You are currently viewing Reframing Your Leadership Development

Apart from showing a genuine interest in the people in your team, and ensuring a values alignment, the next biggest thing you can do as a leader to develop a high performing team is …… to keep doing the work on yourself. I can remember when I started coaching, one of the comments that was consistently made was that as a coach, we need to keep working on ourselves so that our self-beliefs, perceptions and programs don’t get in the way of how we see our clients, and then ultimately how we coach them and therefore what outcomes they achieve.  Perception is Projection! Or put another way, your inner world creates your outer world.
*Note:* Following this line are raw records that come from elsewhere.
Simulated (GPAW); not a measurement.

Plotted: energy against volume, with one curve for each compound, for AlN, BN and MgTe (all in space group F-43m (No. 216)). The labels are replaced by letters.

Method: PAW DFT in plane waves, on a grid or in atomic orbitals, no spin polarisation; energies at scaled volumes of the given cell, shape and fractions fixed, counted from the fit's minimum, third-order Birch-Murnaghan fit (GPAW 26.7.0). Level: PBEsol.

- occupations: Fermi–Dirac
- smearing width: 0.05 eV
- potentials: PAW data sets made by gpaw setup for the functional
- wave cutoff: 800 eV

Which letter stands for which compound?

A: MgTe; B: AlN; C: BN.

So take a look at how your team is functioning and then ask, “What am I projecting?” When we reframe the way we view things, and ask this question, this then becomes a great opportunity for self growth. I love the quote “When we change the way we look at things, the things we look at change.” I’m currently reading ‘Radical Forgiveness’  by Colin Tipping, where he actually talks about one of the approaches I mention in my book, Career Awakening, showing how we can reframe why challenges come into our life.  He touches on a number of spiritual/metaphysical laws, and I’ll share some of them below:

1. “At the soul level, we get precisely what we need in our lives for our spiritual growth. We need others to mirror our misperceptions and our projections and to help us bring repressed material to our consciousness for healing.

In other words, our world reflects back to us something that we need to develop or grow within ourselves. For example, when we have a team member who is challenging our leadership and direction, there is an opportunity for growth. It may be that on some level we are  doubting our leadership, and this person has appeared to help us step back into our power, so we need to ask ourselves, where am I not empowered?

Another one of the laws/assumptions about life is:

2. “The world of humanity is a spiritual classroom, and life is the curriculum. Our lessons are the events that happen in life. The objective is to awaken to the truth of who we are.”

Ask yourself, how often do you stop and view your experiences and challenges from the perspective of being in a classroom, and searching for the lesson that the experience is trying to teach you? When we learn the lesson, the lesson disappears. So if you are grappling with an issue with a team member, or in fact your team, then this is the place to look, and ask “What is the lesson I need to learn from this?”

If you’re having trouble finding the lesson in the challenge, or reframing what is going on in your team, and what it’s trying to show you about your growth as a leader, book in for a session with me. It can help to have someone ask you the right questions to see what’s actually going on.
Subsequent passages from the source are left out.